Saturday, September 19, 2009

More Tone Deafness from the Obama Administration

We're canceling putting 10 missiles there to appease Russia and angering Poland and the Czech Republic. Ok, fair enough. I disagree with the decision as I think we should support our friends, not appease our rivals. What makes this worse is the date. It was announced on the 70th anniversary of the Russian invasion of Poland. Emphasis added. [Link]
I'll leave the question of whether President Obama's decision to abandon a planned missile defense of Poland and the Czech Republic is good or bad policy. As a matter of timing, however, it's surely bad politics. There's surely a better day to make such an announcement than the 70th anniversary of Stalin's invasion of Poland.
Some think it was a good idea, but what concessions will we get for this? [Link]
The Obama administration has an opportunity to turn its decision — which so far seems tentative and even reluctant — into a unilateral display of U.S. strength and confidence, and thereby seize the high ground on arms reduction while warning one of the world’s most recalcitrant proliferators that the game will soon be over. Hopefully, this is an opportunity the president and his advisers will seize.
Even the Democrats are asking what we are getting. [Link]

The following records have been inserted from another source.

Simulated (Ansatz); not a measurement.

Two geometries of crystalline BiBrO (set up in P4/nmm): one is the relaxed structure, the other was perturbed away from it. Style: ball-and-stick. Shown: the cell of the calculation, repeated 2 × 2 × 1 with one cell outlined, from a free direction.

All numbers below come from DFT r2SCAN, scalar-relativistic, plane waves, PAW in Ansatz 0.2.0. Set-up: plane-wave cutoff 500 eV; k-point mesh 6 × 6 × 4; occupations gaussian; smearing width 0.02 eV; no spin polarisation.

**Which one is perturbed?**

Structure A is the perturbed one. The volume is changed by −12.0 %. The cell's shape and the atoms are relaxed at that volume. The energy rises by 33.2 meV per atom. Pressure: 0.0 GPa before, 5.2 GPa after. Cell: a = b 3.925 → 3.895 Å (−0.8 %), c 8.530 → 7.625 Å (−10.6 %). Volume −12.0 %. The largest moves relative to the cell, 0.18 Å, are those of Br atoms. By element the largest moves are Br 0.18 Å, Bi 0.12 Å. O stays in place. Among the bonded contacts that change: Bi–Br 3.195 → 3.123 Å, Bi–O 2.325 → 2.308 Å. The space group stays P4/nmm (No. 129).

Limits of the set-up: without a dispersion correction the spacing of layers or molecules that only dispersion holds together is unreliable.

Republicans talked of President Obama “appeasing” Russia,” “betraying” Poland, and bringing back the Carter administration. They didn’t like his decision Thursday to scrap plans for a missle defense system in Poland and in the Czech Republic, and they dusted off some vintage Cold War anti-communist rhetoric and endorsements of missile defense to express it.

Obama and his aides cast the decision as almost a technical one. But for a president who has said repeatedly that he wants to return U.S. foreign policy to the hard-headed pursuit of national interests rather than scoring ideological points, it was also tangible evidence that he meant what he said.

Some members of Obama’s own party, however, had a simple question for the administration: if this was a return to realism, and a concession to Russia’s long and vocal opposition to the missile program, what, exactly, was the U.S. getting in return for fundamentally changing it?
We're winning friends and influencing people. [Link]
For a bunch that (loudly) prides themselves on "smart diplomacy," the Obama Administration has a tremendous knack for stupidity, to say nothing of historical ignorance. Two of our best friends in the world are less important to these academic twits than "being nice" to Putin and Ahmadinejad, to say nothing of their quarter-century outdated hostility towards missile defense ("you peon--that was a Reagan idea, therefore, it must be bad!").

In the East, seventy years ago, they called this kind of asinine policy the Western Betrayal. Shame on us to repeat the same shameful back-stabs now.

Nile Gardener:

What signal does this send to Ukraine, Georgia and a host of other former Soviet satellites who look to America and NATO for protection from their powerful neighbour? The impending cancellation of Third Site is a shameful abandonment of America’s friends in eastern and central Europe, and a slap in the face for those who actually believed a key agreement with Washington was worth the paper it was written on.

What did you expect from an ideology so blinkered it could look at those countries, most of them free for less than 20 years now, and call them "a motley collection of nations one could buy on eBay"?
Polish Prime Minister snubs after being snubbed. [Link]
Polish Prime Minister Donald Tusk confirmed today that he declined last night to take a call from the U.S. informing him of the decision to scrap planned missile-defense bases in his country.
Two U.S.-based sources close to the Polish government said Thursday that Tusk also rejected a call from Secretary of State Hillary Clinton — on the grounds that, as the head of the government, he should speak to the president.
"Hillary called — and the reason he turned it down was because of protocol," said a source.
Questions about the exchanges surfaced in the Polish press after Obama reached the Czech prime minister late last night to warn of the policy change, but did not speak to the Pole until this morning. And the static offers a glimpse at the distress beneath the diplomatic facade being offered by Eastern European leaders.
Polish Radio reports today that Tusk confirmed an earlier press report that he hadn't taken Obama's call but denied it was due to "technical difficulties."

Tusk said he declined to speak with President Obama during the night because he wanted to “properly prepare for the discussion."

A Polish Embassy spokesman noted that Tusk ultimately spoke to Obama, while Clinton spoke to the country's foreign minister.